Harare intensifies drive to expel white farmers

The Zimbabwe government has intensified a drive to expel white farmers issuing eviction orders to more farmers and threatening to arrest those who have not vacated their properties after the expiry of a September 30 deadline to do so.

Fewer than 600 white commercial farmers remain in Zimbabwe after President Robert Mugabe’s government began seizing land from white farmers, then numbering about 4 000, for redistribution to landless blacks seven years ago.

The Commercial Farmers’ Union (CFU), which represents white farmers, at the weekend said the government had issued eviction orders to more farmers following a court ruling two weeks ago that farmers still occupying land after the September 30 deadline were in breach of the law.

“About 10 of our farmers in different parts of the country were served with fresh eviction notices by officials from the Ministry of Lands and also received phone calls from the police notifying them of the intention to charge them and have them prosecuted in court,” said CFU vice-president Deon Theron.

The farmers ordered to vacate are from the Karoi and Hurungwe farming districts, according to Theron.

A magistrate’s court in the farming town of Chegutu two weeks ago rejected an appeal against eviction by 10 white farmers, ruling that their continued stay on farms earmarked by the government for redistribution to blacks was a violation of the law.

Some of the farmers are believed to be considering appealing against the lower court’s ruling at the High Court.

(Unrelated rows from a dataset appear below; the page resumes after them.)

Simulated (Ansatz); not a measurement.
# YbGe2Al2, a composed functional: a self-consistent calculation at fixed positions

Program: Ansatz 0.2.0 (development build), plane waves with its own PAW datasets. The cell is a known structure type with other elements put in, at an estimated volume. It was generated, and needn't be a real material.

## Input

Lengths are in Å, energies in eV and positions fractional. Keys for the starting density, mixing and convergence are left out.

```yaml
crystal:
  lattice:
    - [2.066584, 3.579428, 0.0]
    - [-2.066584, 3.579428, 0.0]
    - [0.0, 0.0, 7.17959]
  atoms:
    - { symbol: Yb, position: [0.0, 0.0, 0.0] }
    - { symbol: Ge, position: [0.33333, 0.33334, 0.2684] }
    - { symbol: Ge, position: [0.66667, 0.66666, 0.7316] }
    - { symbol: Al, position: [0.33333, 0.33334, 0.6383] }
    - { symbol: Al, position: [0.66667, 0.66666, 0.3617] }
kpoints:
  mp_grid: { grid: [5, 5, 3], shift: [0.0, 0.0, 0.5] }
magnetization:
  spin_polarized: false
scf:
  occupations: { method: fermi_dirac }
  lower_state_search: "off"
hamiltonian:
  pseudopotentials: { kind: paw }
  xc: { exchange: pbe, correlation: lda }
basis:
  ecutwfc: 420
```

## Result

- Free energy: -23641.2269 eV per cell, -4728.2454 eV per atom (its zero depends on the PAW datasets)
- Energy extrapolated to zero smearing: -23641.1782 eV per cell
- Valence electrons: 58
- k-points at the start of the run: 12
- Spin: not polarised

The CFU has said that despite the court ruling it will continue negotiations with the government to try to find an amicable solution to farm evictions.

Theron said: “It’s unfortunate; we have been trying to make efforts to engage the government, but our members have already been given court dates and are going to be prosecuted for producing food for the nation on the farms.”

Lands Minister Didymus Mutasa was not immediately available for comment on the matter. But the government has since the beginning of the year given conflicting signals on the fate of remaining white farmers, with some officials saying they would be allowed to stay and others saying they would be evicted. Nonetheless, evictions have continued sporadically.

Zimbabwe, also grappling with its worst economic crisis to date, has since 2000 relied on food imports and handouts from international food agencies mainly due to failure by new black farmers to maintain production on former white farms.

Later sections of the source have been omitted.